Cross-border labour migration resumed again in Europe after 1918, but on a more limited scale. The war precipitated by an ‘incident in the Balkans’ had led to economic balkanisation in Central Europe. Sizable refugee flows continued and the new League of Nations established the first High Commission for Refugees in 1921.

Global migration, overwhelmingly governed by labour markets and family networks before 1914, has not returned since. Voluntary transnational migration nowadays is also sizable, and co-evolves with business patterns and network feedbacks as before, but does so under mostly restrictive policies rendered less predictable by the politics of ‘strange-bedfellow’ coalitions. Free-market advocates typically join multicultural progressives in seeking relaxation of border restrictions, while labour unions, nativists, and environmental groups are generally more reluctant to see those controls attenuate. Multinational corporations are laboratories of legal alternatives to mass labour relocation, while undocumented migration tends to weaken the efficacy of quotas and restrictions without undoing them (Massey 2000, Facchini and Testa 2011, Long 2013).

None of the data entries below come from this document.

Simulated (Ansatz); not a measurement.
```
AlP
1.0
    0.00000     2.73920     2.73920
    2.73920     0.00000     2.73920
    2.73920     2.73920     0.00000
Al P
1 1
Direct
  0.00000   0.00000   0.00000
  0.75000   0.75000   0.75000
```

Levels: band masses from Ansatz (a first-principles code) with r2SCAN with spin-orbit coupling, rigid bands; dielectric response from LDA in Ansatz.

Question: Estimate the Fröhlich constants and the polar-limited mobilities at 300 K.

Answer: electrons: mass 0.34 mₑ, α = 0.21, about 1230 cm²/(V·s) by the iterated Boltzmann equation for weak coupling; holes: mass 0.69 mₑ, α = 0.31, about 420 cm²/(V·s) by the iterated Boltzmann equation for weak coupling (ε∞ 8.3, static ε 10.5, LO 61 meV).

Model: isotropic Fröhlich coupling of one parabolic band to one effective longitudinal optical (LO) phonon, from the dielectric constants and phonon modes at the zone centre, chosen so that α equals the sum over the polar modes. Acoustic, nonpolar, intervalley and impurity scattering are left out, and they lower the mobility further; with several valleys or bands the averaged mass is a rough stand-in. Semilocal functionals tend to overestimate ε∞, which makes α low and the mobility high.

As salient as the 1914 sea policy change undoubtedly was for the long-term history of international migration, however, this should not obscure important influences running in a reverse causal direction. Because migrant workers are often close to the pulse of an economy, their movement can at times serve as a barometer and bellwether of major social, economic, and political trends.

Modern labour migration is the change in the stock of a segment of the workforce typically overrepresented in temporary and cyclical employment, and migrant networks are usually attentive to hiring trends for those sorts of jobs. Transatlantic shipping line agents and analysts in the early 20th century, for example, often took the level of prepaid tickets as a leading indicator of cyclical fluctuations, which their cyclical steerage business tended to reflect in magnified form. In the US recession of 1907-08 – the sharpest downturn of the decade prior to World War I – factory production was about 20% lower compared to the year earlier, and employment fell roughly 10%, but net migration dropped by about 150% as a large net outflow of migrants returned to Europe (estimates for 1907-08 based on Keeling 2012b, Keeling 2012a).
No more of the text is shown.